Three more reviews to add to the pile. First up, is Mo Ryan for The Huffington Post:
The version of “Game of Thrones” that executive producers David Benioff and D.B. Weiss have created is a meditation on power and its slippery attractions, and perhaps power itself is the lead character in their take on the story — it’s often the entity receiving the most in-depth characterization. In this tale, power and loyalty are locked in a hypnotic dance of betrayal, compassion and confusion. Martin created — and the HBO show has brought to vivid life — a set of memorable outsiders who are doing their utmost to storm various bastions of power and privilege, and even their losses are fascinating. I can’t look away.

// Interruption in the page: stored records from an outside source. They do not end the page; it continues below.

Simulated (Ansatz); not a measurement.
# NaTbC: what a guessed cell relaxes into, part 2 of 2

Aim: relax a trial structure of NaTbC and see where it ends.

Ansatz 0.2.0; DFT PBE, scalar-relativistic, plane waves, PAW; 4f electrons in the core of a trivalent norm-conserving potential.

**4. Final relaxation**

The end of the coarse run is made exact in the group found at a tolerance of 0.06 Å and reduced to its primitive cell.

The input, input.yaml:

Next is Alan Sepinwall for HitFix:
Both Martin and “Game of Thrones” are playing a longer game than that. There are characters like Daenerys and Jon Snow who are thousands of miles away from the central action in the Westeros capital of King’s Landing, and their stories seem like they’ll take a long while before directly impacting what Tyrion and his nasty relatives are up to. Several characters spent all of last season seemingly just traveling from Point A to Point B on a map. It’s all very clearly leading somewhere, but in many ways “Game of Thrones” requires more patience than its predecessors, and the fractured storytelling makes it harder to invest in what’s happening on the way to the big payoffs. We’re very rarely in any locale, with any group of characters, long enough for each story to have the emotional resonance that the material deserves.
Tim Goodman of The Hollywood Reporter has nothing but praise for the show:
And in keeping with the no-spoiler rule, all that really needs to be said about Season 3 is that the first four hours are immensely enjoyable and leave you, at the end of each, pleading like a junkie for the next six. This, of course, is the curse of Thrones’ finest achievement and it does have one unfortunate side effect for the individual episodes: this sprawling story being told in only 10 episode, doles out in an hour only precious morsels of plot from a variety of characters and clans, then abruptly switches to the next character or clan and so on. The end result is, despite the brilliant quality, a bubbling frustration for more, more, more.
And the New York Times, as usual, seems confounded by the show and its popularity, despite enlisting a self-proclaimed fantasy fan to review it this year.
As this popular adaptation of George R. R. Martin’s “Song of Ice and Fire” novels returns on Sunday night, it falls into an already familiar pattern. Tiny bursts of action are separated by wide expanses of conversation — veritable kingdoms of explication during which medieval spreadsheets of plot, history, geography and family lineage are explained in the mellow tones of stage-trained European actors. Presumably the balance will slowly shift toward action as the plot builds, over the course of 10 episodes, to some climactic mass bloodletting, in this case involving those who were hot on Sam’s heels.
Winter Is Coming: To be honest, I’m less interested or concerned with reviews this season. The show is a hit. I love it. Lots of others do as well. That’s all that matters.